Exploring gentrification {long read}

As some readers will know I have strong views on gentrification. We travelled to Berlin earlier in  July and I was curious about how our old neighbourhood is shaping up five years after we left. I’ll set the scene a little. We lived in Pankow which is slightly further out from Prenzlauer Berg, the area where most affluent incomers want to live at the time. When we lived in Pankow it was still a little down at heel and certainly retained an air of old East Berlin, although the tentacles of gentrification were creeping out.There were plenty of renovated apartment buildings, such as ours, but they were often sandwiched between other ones which where unpainted, externally unrenovated and still bore the scars of gun shots from the war and subsequent liberation, even all those years later. The common spaces on these buildings were also a little tatty but the apartments themselves were well cared for. Many buildings in the streets around where we lived are owned by a public housing association and are currently undergoing extensive and in many cases unwelcome (by the tenants) renovation. The rents are shooting up and residents who have lived in these homes all their adult lives are being forced out as they can’t afford massive rent increases. Tenants are putting up a good fight, but I fear it is futile.

In our last six months in our apartment, the owners of the building began to convert the attic space above us into a penthouse and judging by Google Maps satellite view it is pretty fancy! The old cigarette factory and a brewery building have been converted into luxury apartments and there were plans to also convert an old asylum into more (although that project seems to have stalled). The semi derelict sommerbad (summer swimming pool) close to our old home is due for a multi million Euro facelift with new pools added (the old GDR sections seem to still be abandoned).
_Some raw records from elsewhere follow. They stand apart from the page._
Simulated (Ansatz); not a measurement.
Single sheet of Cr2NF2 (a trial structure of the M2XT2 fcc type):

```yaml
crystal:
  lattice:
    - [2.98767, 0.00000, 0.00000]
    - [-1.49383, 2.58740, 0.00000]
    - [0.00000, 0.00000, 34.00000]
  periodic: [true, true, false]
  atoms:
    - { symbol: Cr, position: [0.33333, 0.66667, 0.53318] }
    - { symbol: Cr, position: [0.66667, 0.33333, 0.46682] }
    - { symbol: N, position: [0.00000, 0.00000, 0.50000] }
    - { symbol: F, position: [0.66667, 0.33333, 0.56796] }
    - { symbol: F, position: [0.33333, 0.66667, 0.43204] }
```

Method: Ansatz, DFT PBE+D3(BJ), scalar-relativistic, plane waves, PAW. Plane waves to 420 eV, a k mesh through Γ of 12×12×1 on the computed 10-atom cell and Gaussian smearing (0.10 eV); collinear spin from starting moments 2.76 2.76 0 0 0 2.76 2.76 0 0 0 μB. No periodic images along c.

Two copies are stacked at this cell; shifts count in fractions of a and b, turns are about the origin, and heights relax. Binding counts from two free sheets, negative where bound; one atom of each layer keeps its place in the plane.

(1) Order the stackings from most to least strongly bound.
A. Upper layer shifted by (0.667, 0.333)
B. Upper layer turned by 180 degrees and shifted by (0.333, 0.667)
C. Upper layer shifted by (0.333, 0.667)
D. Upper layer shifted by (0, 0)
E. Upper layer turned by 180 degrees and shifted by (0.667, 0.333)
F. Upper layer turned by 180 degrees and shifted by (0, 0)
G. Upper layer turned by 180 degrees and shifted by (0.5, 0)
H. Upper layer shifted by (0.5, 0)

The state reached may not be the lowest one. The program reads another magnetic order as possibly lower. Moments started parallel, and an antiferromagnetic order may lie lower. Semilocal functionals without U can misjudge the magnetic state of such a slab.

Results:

On our visit we took the U bahn out to Pankow and indeed our old street has been spruced up a lot. The building I mentioned above is very shiny and new now and the daycare that used to be in the basement has been replaced by a nail bar. I could certainly see the tentacles of gentrification in the main streets around the station but the Rathaus Center shopping centre was still exactly the same and they have a strapline now of “The Original Pankow” – a little passive- aggressive pop at the changes in the area, I think. Bizarrely the prime space opposite the shopping centre, where a supermarket had just been demolished when we were there in 2012 has still not been built on and behind the ‘temporary’ wire fences nature has taken over.

When I lived there I wished that the area looked a little less sad and that is was not such as huge reminder of GDR years but I didn’t wish to change the fabric of the area and the personality that it had (much as I didn’t enjoy living there, it had a personality). But capitalism is hard at work and as ‘renovation’ and gentrification take hold, then the real residents get pushed out to be replaced by more transient people, less interested in a community and the history of the area. Just think of the usual journey of gentrification – an area has a personality and some ‘grit’, hipster types love how gritty it is and how they can rent at a decent price, but they would prefer more of ‘their’ types of shops and business there despite how much they love the ‘grit’. In come fancy coffee shops, artisanal breads, vintage clothes shops, street art for Instagrammers to pose by, craft beer bars etc etc and up go rents. Out go traditional businesses as their former clientele are forced out of the area.

The area then looks like every other gentrified area in any big city. The businesses are not sustainable for the years that the old ones were and the area loses its soul and personality. When I first moved to Berlin I couldn’t understand why people didn’t want to live in renovated places, why there was such a backlash against improvement and modernisation but now I get it. There was tons of anti yuppie (as they were called then) graffiti as the old bohemian elements on Prenzlauer Berg were replaced by speculative landlords out to make a ton of money on properties they had bought for peanuts when the Wall fell. One of the landlords we encountered was a prime example of this. She could have been any age from 55 to 75 due to her obvious love of botox. She had snapped up a load of semi derelict buildings straight after the Wall fell, demolished them and waited a bit, then replaced them with sparkly new apartments with the ubiquitous underground parking (which cost an extra €150 on the rent but is not optional (in 2011 can only imagine the price now))

Returning last year I noticed the graffiti has gone in many places as these people have given up the fight against underground parking for fancy cars, sourdough bread and flat whites.

Now onto my little vanity project. I can see the rumblings of this happening in my own area on Amager so I am planning to make a list of all the current businesses along Amagerbrogade and maybe another street and revisit the list in a year’s time. In the meantime I will continue to support smaller more established business where I can. As a counterpoint to this I shall also do a similar project on Istedgade to explore the longevity of the new ‘hipster’ businesses (I have written before about this area before). This is not intended to be an academic project but something to inform me and others on the speed of gentrification and also its short term and transient nature. I will post about this as the project progresses.

Just a point of note, I am not against progress and I understand that people need places to live but progress should not be at the expense of existing communities.